Can cheating save a relationship?

Dear Relationship Gurus,

Whenever someone cheats, friends and family are always quick to say: “leave him/her!” or “He/she will do it again!” This usually comes after they say “aww” or “I told you so.” Cheating is often viewed as the point of no return in relationships. However, people often take cheaters back. Feelings are hard to cut on and off so even when someone hurts you and betrays your trust, you may still want them in your life. Second chances are given to the cheaters in the hopes that they’ll realize the error of their ways or that the whole cheating episode will make the relationship stronger. But is it possible for cheating to make two people grow closer?

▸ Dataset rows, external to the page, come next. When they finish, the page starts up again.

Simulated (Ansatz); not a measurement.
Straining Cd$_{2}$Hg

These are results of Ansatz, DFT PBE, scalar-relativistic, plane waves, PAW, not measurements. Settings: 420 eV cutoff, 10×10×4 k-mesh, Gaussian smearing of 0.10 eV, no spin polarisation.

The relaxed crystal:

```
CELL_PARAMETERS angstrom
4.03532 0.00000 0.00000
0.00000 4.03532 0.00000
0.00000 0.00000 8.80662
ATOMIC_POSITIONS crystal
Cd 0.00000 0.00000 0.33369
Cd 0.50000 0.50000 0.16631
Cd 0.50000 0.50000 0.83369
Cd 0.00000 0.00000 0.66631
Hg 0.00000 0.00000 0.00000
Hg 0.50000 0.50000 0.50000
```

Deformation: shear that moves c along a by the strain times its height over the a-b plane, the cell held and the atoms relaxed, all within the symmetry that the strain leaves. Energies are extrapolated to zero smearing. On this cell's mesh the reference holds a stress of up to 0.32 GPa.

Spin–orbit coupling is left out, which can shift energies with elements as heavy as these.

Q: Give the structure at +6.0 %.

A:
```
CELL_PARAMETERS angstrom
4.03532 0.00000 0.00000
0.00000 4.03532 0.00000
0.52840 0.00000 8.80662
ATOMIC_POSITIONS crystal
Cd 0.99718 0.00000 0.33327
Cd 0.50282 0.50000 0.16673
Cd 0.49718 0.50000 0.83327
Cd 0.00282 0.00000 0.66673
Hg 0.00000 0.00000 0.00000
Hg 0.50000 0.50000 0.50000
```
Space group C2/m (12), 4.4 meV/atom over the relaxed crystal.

Cheating is one of those slippery terms that means different things to different people. I know what you’re thinking, “no it’s not! Cheating is cheating!” But actually, I feel like it’s hard to define across the board. Some women might think their man is cheating if he performs any physical act with another woman, i.e., kissing, oral sex, and of course sex. I like to define cheating as any act with a person (or people depending on how you like to get down) other than your significant other that would lead your significant other to feel betrayed. Sometimes physical acts don’t mean anything or even half as much as the emotional connection your partner has formed with someone else. After all, a one-night stand is one thing but if your partner repeatedly cheats on you with the same person it usually means there’s something there. And of course I’m not just painting the picture of cheaters as solely being men. I actually believe women cheat more than men, we just get caught less because we’re better at hiding it…it’s in a lot of women’s nature to be shady. Also, women tend to have emotional affairs more so than physical affairs, so their partner may not even consider it cheating.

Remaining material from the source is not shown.